Is the surface of a donut distinguishable from pac-man's world? Pac-man's world is topologically like the surface a donut. Pac-man's world is also locally flat. For example, the interior angles of a small triangle will always add up to 180 degrees. Conversely, when I picture a donut in my mind, it's not very flat. Dissimilar to pac-man's world. Yet I'm having trouble coming up with a way to distinguish between the donut's surface and pac-man's world from the inside of the space. (When I say 'donut' I mean a literal donut embedded in 3d space, with a hole through the middle and all that, but from the perspective of ants walking on the surface trying to figure out if they're pac-man or not.) 

Your picture of the surface of a donut is correct: it is curved.

Not all metrics on a topological surface will have the same local properties.

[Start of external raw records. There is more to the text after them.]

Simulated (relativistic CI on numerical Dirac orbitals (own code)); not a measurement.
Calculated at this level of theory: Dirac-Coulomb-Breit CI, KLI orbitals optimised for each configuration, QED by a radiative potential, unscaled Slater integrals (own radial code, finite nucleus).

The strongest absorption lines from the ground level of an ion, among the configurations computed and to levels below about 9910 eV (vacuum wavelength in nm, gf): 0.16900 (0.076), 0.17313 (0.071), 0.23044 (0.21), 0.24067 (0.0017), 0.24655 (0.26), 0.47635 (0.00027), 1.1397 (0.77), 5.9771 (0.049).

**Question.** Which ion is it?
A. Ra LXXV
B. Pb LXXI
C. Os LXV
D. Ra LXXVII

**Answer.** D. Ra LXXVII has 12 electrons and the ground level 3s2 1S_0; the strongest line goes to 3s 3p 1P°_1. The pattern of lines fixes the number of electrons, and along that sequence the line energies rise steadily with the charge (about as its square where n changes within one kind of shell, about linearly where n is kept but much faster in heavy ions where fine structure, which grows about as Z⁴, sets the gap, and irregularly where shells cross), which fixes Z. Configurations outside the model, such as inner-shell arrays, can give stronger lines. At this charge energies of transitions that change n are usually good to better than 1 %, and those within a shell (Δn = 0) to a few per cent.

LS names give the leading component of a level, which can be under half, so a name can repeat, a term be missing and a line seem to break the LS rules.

For example, although a donut surface does indeed have flat metrics, it also has nonflat metrics, and the donut surface is one of them. 2d entities living on the surface of a donut could indeed distinguish their donut from pac-man's world, by making little measurements of length and area. For instance, they could measure the radius and area of a small circle on their world, and for almost any circle they chose, they would discover that the formula $A=\pi r^2$ fails, so their world is not flat.

More specifically, if they take a small circle centered at a point on the inside of the torus, $A > \pi r^2$ (the surface is negatively curved in the inside region). On the other hand, if they take a small circle centered at a point on the outside of the torus, $A < \pi r^2$ (the surface is positively curved in the outside region).